He realized this firsthand when his twin daughters flew the nest for college. Suddenly, his home felt empty, and he was "homesick in my own home." The man needed a ritual to help him cross that threshold, because apparently, just waving goodbye from the driveway isn't quite enough to process 18 years of parenthood.

Humans, it turns out, have been doing this for 300,000 years. We were burying our dead before we even had fully modern human anatomy. So, while your phone might feel like an extension of your hand, group gatherings are the original social network. We gather when someone joins (weddings, births), when they leave (coming-of-age, death), or when life just generally throws a curveball (new job, new city).
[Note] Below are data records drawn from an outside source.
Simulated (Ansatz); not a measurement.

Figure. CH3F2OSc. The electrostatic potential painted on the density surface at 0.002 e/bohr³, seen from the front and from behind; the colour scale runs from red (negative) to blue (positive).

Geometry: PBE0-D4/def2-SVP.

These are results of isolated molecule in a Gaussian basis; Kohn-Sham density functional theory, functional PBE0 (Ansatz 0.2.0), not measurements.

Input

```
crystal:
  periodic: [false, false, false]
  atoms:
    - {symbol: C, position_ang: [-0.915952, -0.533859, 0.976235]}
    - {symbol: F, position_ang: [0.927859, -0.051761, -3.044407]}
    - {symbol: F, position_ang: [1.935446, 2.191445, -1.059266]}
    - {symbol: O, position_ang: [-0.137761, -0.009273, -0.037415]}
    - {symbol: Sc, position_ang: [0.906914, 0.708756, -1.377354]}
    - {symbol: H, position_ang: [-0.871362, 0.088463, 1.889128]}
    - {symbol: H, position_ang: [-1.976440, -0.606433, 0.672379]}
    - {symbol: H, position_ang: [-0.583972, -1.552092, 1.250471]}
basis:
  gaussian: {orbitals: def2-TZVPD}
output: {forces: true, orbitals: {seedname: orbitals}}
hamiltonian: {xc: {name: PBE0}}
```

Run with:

But here's the kicker: we're doing it less. Birth rituals are down. Coming-of-age ceremonies? Plummeting. Marriage rates have dipped below 50% of American adults. And only one in three Americans get any kind of ceremony after they pass. It seems we've been quietly opting out of togetherness, one life event at a time.
Yet, people are pushing back. Feiler saw it in 16 countries: everyday folks are creating new ways to gather, resisting the digital deluge, the loneliness epidemic, and the algorithms designed to pull us apart. Because, as he puts it, ritual gatherings are the "oldest human algorithm," and they're the glue holding society together. And frankly, we could use some industrial-strength glue right about now.

How to Build Your Own Togetherness
Feiler even led a ritual at TED, proving you don't need ancient texts or a secret society. All you need are three acts: a beginning, a middle, and an end.
Act I: The "Wow" Opening
First, make it special. Create a boundary. A circle, a garden, a beach spot. This tells everyone: "Outside we were that, inside we are this." At TED, he used flameless candles and a simple question: "What's bringing you joy today?" The goal is to welcome with joy, whether it's a flower, a candle, or a particularly catchy song. Then, state your purpose, like, "We're here to send these kids off to college," or "We're here to comfort someone facing a double mastectomy." No lectures, no fixing – just marking the moment.
Act II: The Peace Plan
The middle is where you tackle the problem, or as Feiler unromantically calls it, an "unromantic" compromise rehearsal. When his dad died, his mom wanted yellow roses at the funeral, his sister insisted on throwing dirt on the coffin. His solution? Three dozen yellow roses and small bags of sand (his dad loved the beach). Everyone felt heard, and the conflict dissolved into something deeper. The goal is to calm divisions and make everyone feel welcome.
At TED, people paired up, ate bitter chocolate while sharing challenges, then sweet chocolate while defining a "sweet outcome." Then, they stuck water-activated candles into bowls of water, offering a wish for their partner's outcome. The room lit up, illustrating that "we’re all going through difficulty. Let’s do it together."
Act III: A Shot of Hope
Every ritual needs to end on a high note, focusing on the best version of the group. At TED, people wrote hopes on pebbles, then swapped and read each other's. The idea? To create a "web of hope" where everyone works to make their own and others' dreams come true. Because who doesn't need a little shared optimism?
From kindergarten circles to sports team huddles, these small moments calm us, synchronize our heartbeats, and align us with others. It's the human equivalent of rebooting the system. And the good news? People across generations are getting wise to it. They're tired of "top-down, institutionally mandated, meaning-free life rituals" and are creating their own, from the bottom up. So, go ahead. Reclaim your community. Your family, your book club, your yoga class — they're all waiting for their moment. And probably, a good story to tell after.